Stan's onto something here. Senate Democrats have suddenly shifted into high gear to pass the Bush tax cuts for those under $250,000 before they go out for their August recess. Democratic staff will meet at 12:30 p.m. tomorrow, and Democratic senators will caucus at 4:30 p.m. There's still a lot of work to do to bridge the big gaps within the caucus on the estate tax and on the top rates for capital gains and dividends. Senate Democratic leaders want to put Republican senators on the spot defending tax cuts for the rich before the election. The Statutory PAYGO Act of last February exempts most of these tax cuts, except for keeping the dividends rate below 39.6%, but that too may be set at 20% or even 15% I'm told. It's none to soon for the stock market, which has had this as one of its concerns lately.

This story from Jay Newton-Small of Time confirms what I posted earlier today about the Senate Democratic leadership wanting to vote before the election on extending the tax cuts enacted during the Bush administration.

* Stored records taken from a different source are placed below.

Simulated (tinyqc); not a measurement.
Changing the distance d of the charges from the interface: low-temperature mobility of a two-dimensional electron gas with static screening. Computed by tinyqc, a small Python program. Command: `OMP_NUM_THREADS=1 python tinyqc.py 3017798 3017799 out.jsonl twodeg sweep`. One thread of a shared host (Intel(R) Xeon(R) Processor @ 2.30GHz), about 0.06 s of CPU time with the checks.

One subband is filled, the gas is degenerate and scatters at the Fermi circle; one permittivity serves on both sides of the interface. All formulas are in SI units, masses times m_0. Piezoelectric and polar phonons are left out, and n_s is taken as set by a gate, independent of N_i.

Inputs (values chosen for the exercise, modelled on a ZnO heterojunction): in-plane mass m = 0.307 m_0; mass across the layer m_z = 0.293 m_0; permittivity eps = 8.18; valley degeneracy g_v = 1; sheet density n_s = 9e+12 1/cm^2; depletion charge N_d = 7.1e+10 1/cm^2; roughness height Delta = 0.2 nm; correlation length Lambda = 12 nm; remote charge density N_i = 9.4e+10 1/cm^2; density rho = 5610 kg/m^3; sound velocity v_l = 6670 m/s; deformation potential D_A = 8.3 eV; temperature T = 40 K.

I will resist the strong urge to say I told you so.
Here's the money quote:
The emerging tax plan is designed, as much as anything else, to clarify the differences between the two parties as they hurtle toward the fall elections. Following on their success with the financial-regulatory-reform bill, Democrats are betting that Republicans will once again take up a legislative battle on behalf of the wealthy. "Republicans are going to have a real choice ahead of them," says a Democratic aide.